PM: I told ministries to withdraw from Quaestor

Deals

Hungary’s Prime Minister Viktor Orbán today said that he personally urged government ministries to withdraw their money from Quaestor investment house because he suspected that the scandal a few days earlier at Buda-Cash brokers would set off a domino effect, bringing down independent Hungarian brokerages, Hungarian online daily index.hu reported.

The prime minister was responding to a journalistʼs query, at a press conference in Sopron, about why the Hungarian Foreign Ministry withdrew its money from Quaestor just before the investment firm became insolvent. Orbán said that, watching how individuals and municipalities saw their monies being frozen at Buda-Cash, he told government institutions to withdraw money from all brokerages.

MNKH, a state-owned company supervised by the ministry, reportedly signed an agreement with the brokerage arm of the Quaestor group in March 2013 and had assets amounting to HUF 3.9 bln at the troubled brokerage house. 

According to the ministry, MNKH decided to withdraw its capital from Quaestor on March 5. Quaestor declared insolvency on March 9 and filed for bankruptcy on March 19. According to index.hu, even though MNKH reportedly made the decision to withdraw its assets from Quaestor on March 5, the actual transaction did not take place until March 9, the same day Quaestor reported insolvency.

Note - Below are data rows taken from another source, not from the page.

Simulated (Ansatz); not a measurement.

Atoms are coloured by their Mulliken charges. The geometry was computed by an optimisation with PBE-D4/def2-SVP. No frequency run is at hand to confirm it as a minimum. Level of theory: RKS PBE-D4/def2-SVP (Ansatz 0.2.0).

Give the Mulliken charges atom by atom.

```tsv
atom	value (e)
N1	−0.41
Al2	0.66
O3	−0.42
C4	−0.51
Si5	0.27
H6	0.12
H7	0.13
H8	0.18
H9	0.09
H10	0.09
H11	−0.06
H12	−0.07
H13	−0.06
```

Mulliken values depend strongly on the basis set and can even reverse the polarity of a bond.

The Ministry of Foreign Affairs issued a press release yesterday, saying it "did not acquire any illegal information whatsoever” in response to allegations that the ministry had insider information about the instability of Quaestor. The ministry statement also said that “Quaestor has always complied with all regulations in the past”.

Ownership hassle

In a related development, Hungarian online daily 444.hu, citing public records, said that not long before Quaestor went bankrupt, there was a change in leadership, under which Csaba Tarsoly, who had been the owner and CEO of the brokerage, was changed with Béla Orgován.

An investigation by 444.hu published yesterday indicated that Orgován had been in prison many times and he never finished elementary school.

Driven by media criticism of Orgován’s promotion to Quaestor’s owner, Tarsoly told Hungarian news agency MTI that he is taking back his position at the brokerage. He said that he made a mistake to do as his “reorganizational consultant suggested” and he unwillingly gave the “false impression” that he was trying to escape from being made responsible for the situation at Quaestor.